“Someone who has the time and the space to think about the mystery,” is how Rev. Lance Schmitz responds when I ask him to define his role as a pastor. I’m captivated by this idea of “the mystery,” because the experience of God that I’m seeking to grasp differs from one person to the next, and it’s beginning to feel like a mystery we’re all trying to solve. Lance tells me his role is about helping others figure out how God interacts in the world and in their lives. He tells me he sees himself as one who is ahead of the way, leading others, but not because he thinks he is any better, “it’s just that I’ve got the time and the space afforded to me to be a person that shares hope, that shares the Good News.” I’m beginning to think he is a few clues ahead of me.
I think I know what he means when he talks about “the Good News,” after all we were religion majors and ministry interns together nearly fifteen years ago. But the way he explains the Good News today is a bit different than how I would’ve explained it as a junior in college. “Yes, in the Christian sense of Good News, but also in the sense of good news like, it’s gonna work out somehow,” he says, “and I’m fairly certain that it will work out.” For Lance, living out the Good News means being deeply engaged with his community, “helping see where hope is breaking in around us, so that others can also be engaged and involved.” The mystery and the lofty thinking, they are deeply intertwined with a very earthy humanity in his brand of ministry. Being present, being ready and available, and officiating over milestone moments such as births, weddings and funerals, seem to him as significant as contemplating “the ineffable mystery of God.”

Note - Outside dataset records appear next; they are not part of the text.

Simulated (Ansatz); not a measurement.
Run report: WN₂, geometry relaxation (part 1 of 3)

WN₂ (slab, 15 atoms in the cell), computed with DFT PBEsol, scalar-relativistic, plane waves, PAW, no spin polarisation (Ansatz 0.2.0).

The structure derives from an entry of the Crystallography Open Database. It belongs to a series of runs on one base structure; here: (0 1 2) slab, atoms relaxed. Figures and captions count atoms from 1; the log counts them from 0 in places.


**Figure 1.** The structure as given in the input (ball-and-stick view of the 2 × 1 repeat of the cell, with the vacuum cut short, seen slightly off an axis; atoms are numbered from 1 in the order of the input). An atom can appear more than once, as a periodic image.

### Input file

I’m hanging on to every word Lance speaks; this is most certainly Good News! But the ministry is not all hope and happiness. “Being a minister is a very lonely profession. This is the side that people don’t talk about,” he tells me. I’m more than a bit shocked as I hear him explain that clergy have some of the highest rates of depression, substance abuse and even suicide. When I think of a pastor, I see someone constantly surrounded by people, how on earth could a pastor ever feel lonely? “You’re surrounded by people, but you have few friends,” he says. This is why, he tells me, it’s very important for a minister to seek friendships outside of their own congregations, because the risk of creating the appearance of allegiances or favoritism within the church is too great and too costly.

When asked what he is grateful for, Lance looked at his son who was sitting in his lap and said, “This.”
Lance left his circle of friends, or as he says, his “community of reference,” back in Oklahoma City, where he used to live and pastor. Late last year he, his wife and their son moved to Kansas City where Lance is pastor at Rosedale Congregational Church, UCC. This is his first time working outside of the Nazarene Church, the denomination in which he first found his faith and the denomination in which he prepared and served until now. He explains the way the United Church of Christ (UCC) operates and how it allows for a diverse range of beliefs and approaches to ministry. I ask him what is the common ground or unifying thread in a Church that allows for so much plurality. “It’s not just one thing…a lot of it is tradition, the way of organizing life through liturgy, but also this idea that Jesus is Lord. What that means for people can vary, but there’s this idea that Jesus is whom we organize our life around.”
Lately I’ve noticed a lot of people saying things like, “I’m spiritual, not religious,” and, “I don’t have a religion, I have a relationship.” As I hear Lance talk about his faith and his views, I wonder what he makes of all this. “I consider myself a very religious person. I need religion, I need structures and routines to help me be the person I think God is calling me to be.” This is not exactly the answer I was expecting, so he explains, “Religion is what binds me to other people, it is a system and a structure that helps me transmit my values through time.” As one who loves religion(s), this is music to my ears. I understand why so many people speak of religion disdainfully, but I still believe there is something of awe and wonderment in religion that we can at least appreciate, and it worries me to see religion so easily dismissed. “Christianity is a religion – there are agreed-upon systems of belief. And I understand the sentiment behind ‘I have a relationship, not a religion,’ it just doesn’t speak to me. I’m profoundly religious. Religion is a word that means ‘to bind together,’ and that’s what I need – a system and a structure to help me bind myself to God and to others.”
As I’ve been talking to people of faith in the past few weeks, one of my favorite things to ask is how they experience God. Because Lance has talked about “the mystery,” I’m surprised yet again by his answer. He talks about social work, about church members sacking groceries for inner city families. I tell Lance that his examples of “God experiences” sound very human and very natural. “Sacking groceries is as supernatural to me as some sort of feeling that happens during a church service. I feel those moments just as much in a wonderful service as I do in the humdrum, day-to-day. God can be experienced anywhere if we just have the patience to slow down.”
An hour later I feel like maybe I’ve unlocked a few more clues, I’m getting closer to figuring out this mystery. But every question seems to give birth to three more questions, and Lance is perfectly comfortable with questions; he actually seems to thrive in them. “I don’t know what it is, and I’m okay with that. God is not some scientific formula to be figured out. God is to me something bigger. I have no problem with questions, doubt is not the enemy of faith.” “Whoa! Can you tell me more about that,” I ask. He replies, “you can’t have any answers unless you have questions, and part of the fun is trying to figure it out. I mean, Neil deGrasse Tyson has made me love God more because he has good questions. And I realize that faith is not science. Science is true whether I believe it or not, faith is not the same way. Faith is bigger than that.” And so, the mystery remains.